One participant remembered her family, the Sambells, in church. They formed the backbone of Wyclif Congregational, Surrey Hills.

I am about three. I sit in the second front pew in the centre. (No-one sits in the front pew except, later, a shabby old man, and his presence there is noted.) I stay in church for the whole service for only a short while; I must be too old for crèche and too young for something else.

My grandmother, Rose, sits with my grandfather near the front towards the right-hand end of the long centre pew, in a black coat and shiny straw hat. She will be the head of the extended family when my grandfather dies in about five years. My father and uncles, middle-aged and distinguished men, are like dutiful children in ‘going to speak to Mother’ after church, but all her children are attentive and dutiful; the men go to greet her on Sundays, but the women have been running around doing things for her all week while the men are at work.

In the choir are a load of Sambells: Auntie Lil, Auntie Elsa, my mother, my great-aunt Amy, my sister Lorraine for a while, and Auntie Enid. There are no family men in the choir; Sambell men of that generation can’t sing.

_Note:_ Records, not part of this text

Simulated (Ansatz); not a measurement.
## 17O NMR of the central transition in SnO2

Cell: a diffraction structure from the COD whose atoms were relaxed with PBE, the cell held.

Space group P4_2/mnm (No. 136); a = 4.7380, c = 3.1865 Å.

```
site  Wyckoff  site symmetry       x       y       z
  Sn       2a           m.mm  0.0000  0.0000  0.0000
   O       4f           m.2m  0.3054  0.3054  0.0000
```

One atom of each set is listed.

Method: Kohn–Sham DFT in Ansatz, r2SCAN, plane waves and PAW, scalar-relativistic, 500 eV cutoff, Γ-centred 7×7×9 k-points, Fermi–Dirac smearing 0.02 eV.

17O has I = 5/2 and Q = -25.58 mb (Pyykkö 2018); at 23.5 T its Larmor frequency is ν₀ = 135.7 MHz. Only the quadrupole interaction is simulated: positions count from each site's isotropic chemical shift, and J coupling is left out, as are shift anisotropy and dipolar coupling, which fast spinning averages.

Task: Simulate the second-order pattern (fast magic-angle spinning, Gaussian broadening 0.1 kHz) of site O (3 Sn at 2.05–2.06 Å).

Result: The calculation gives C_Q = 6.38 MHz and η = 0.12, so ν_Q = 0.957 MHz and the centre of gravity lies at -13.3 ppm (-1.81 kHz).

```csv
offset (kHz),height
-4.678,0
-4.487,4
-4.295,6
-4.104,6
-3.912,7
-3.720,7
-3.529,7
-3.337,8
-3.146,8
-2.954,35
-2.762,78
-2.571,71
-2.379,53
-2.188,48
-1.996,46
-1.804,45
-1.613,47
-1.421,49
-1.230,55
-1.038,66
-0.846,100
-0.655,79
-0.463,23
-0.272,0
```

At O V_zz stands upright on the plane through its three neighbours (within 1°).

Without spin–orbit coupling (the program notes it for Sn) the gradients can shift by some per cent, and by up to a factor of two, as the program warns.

My Uncle Stan, who is Church Secretary, sits on the left-hand end of the centre pew further back; he will get up, walk to the front and read the notices before the collection. As soon as he begins, people will start rummaging in purses and pockets for their money. He will end the notices with the words “Your freewill offering will now be received” and the collection will be taken up.

Near Grandma are other family members: Auntie Joyce and her friend Nan and Auntie Beryl, Uncle Eric and Brian and Judith. Perhaps Beryl and Eric sit behind me; I can remember Eric’s beautifully-modulated English voice saying “Hallowéd” in the Lord’s Prayer while the rest of us say “Hallowed” with our Australian accents. Uncle Neil is there somewhere, with my cousin Noelle. My Uncle Keith expresses his independence by sitting somewhere else.

I sit beside my father. When the sermon begins, he reaches into his breast pocket and takes out a propelling pencil and a sheet of paper, perhaps a church notice which is blank on the back. During the sermon, which I believe to last for five hours, he draws cats with funny faces on the paper.

Those of us who are not related to Wyclif’s largest family nevertheless understand our position there by placing ourselves in relation to the Sambells.

Let us consider my friend Adrian Sambell.

Ade’s grandmother was bridesmaid to my maternal grandmother Amy, but my grandmother couldn’t attend her best friend’s wedding because she was in a delicate condition at the time. That situates me. The mother of my best friend Jan is a friend of Ade’s aunt Beryl Firth (née Sambell). That situates Jan. The son of Karl Woolley and his wife, a charming, quiet, silver-haired couple of German extraction who have suffered from Karl’s name during World War II, will later marry the step-daughter of Ade’s Auntie Lil. The Woolleys are tied in retrospectively.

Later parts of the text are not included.